Xpra: Ticket #224: synchronized X11 calls and performance

In trying to fix support for running gtkperf, I found out that r1783 (use synchronized X11 calls by default) caused a fairly big performance regression. The problem is that we cannot simply go back to unsynchronized calls because then we get random blowups in unpredictable places when the system is stressed:

ie: when running gtkperf -a in a loop)
ie: #208, #167, #71, etc

So I've mitigated this by optimizing the hell out of the critical codepaths, see: r2307, r2303, r2302, r2294, r2291, r2290, r2275, r2271, r2270, r2269. Including writing an inlined cython version of trap.call for get_pywindow (see r2289). Also, we now try to group more X11 calls before calling XSync (see r2281) and we keep broken window models around longer to avoid attempting to create them dozens of time before giving up: we take a shortcut (see r2304), which also fixes a bug where the same gdk window would end up having dozens of event receivers (as made apparent by r2267). I've reviewed every single call to trap.call and trap.swallow and replaced them with their more explicit counterpart (sync/unsynced), see: r2285, r2284, r2282, r2280, r2279, r2277, r2276 The general rule is to use synced calls when not in the critical path (ie: during setup or rare/important events) or when we must ensure a consistent state (ie: setting up window model wrappers, etc) - there are only a few cases where we can do unsynced calls: generally when we are certain that the call will be followed by another synced call before returning from the thread, or when the syscall is deemed safe. We now have much better support for profiling CPU usage: see r2298, r2297

What is left:

#225: improve damage handling in python UI thread
check which X11 calls really do need synchronized error handling and which ones do not (in particular, property change/get/set calls - unsure about those).
gtkperf -a, and probably other applications too, can still generate hundreds of DamageNotify events per second, more than we can deal with. So we end up starving the main UI thread and the server latency goes through the roof: often higher than 5 seconds! Which also makes us raise the batch delay way too high - but in a way, this is the right response, so probably no need to change that. What we need to do is ensure we deal with the DamageNotify much more quickly. Options:
- do more profiling, maybe I've missed something..
- do some initial batching in the cython event handler, and pass a list of damage regions (via idle_add or timeout_add) instead of just one damage rectangle.
- avoid most of this indirection stuff with gobject signals going via CompositeHelper then WindowModel then Server (each signal call has to go from one class to another via python to C and back...)
- give up and re-write most of the server in C...
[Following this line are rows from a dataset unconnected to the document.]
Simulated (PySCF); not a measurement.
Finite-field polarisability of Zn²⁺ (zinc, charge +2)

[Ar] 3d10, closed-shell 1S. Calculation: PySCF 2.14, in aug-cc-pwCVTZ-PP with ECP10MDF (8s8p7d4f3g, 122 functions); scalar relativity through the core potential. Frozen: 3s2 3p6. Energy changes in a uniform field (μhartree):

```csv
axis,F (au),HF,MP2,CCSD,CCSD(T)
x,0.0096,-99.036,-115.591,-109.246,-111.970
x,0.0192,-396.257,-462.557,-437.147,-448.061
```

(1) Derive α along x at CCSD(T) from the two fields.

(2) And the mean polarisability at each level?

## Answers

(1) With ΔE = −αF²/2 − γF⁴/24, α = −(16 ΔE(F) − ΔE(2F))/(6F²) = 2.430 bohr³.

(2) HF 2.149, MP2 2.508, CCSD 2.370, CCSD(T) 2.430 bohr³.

Fri, 21 Dec 2012 04:24:20 GMT - Antoine Martin: status, description changed

Fri, 21 Dec 2012 04:30:45 GMT - Antoine Martin: attachment set

Fri, 21 Dec 2012 04:32:07 GMT - Antoine Martin: attachment set

Fri, 21 Dec 2012 04:32:59 GMT - Antoine Martin: attachment set

Fri, 21 Dec 2012 06:55:48 GMT - Antoine Martin: description changed

Tue, 08 Jan 2013 15:17:30 GMT - Antoine Martin: status changed; resolution set

Also see X11 errors debugging wiki which has a sample error.py which can be used to debug or trace these sync issues.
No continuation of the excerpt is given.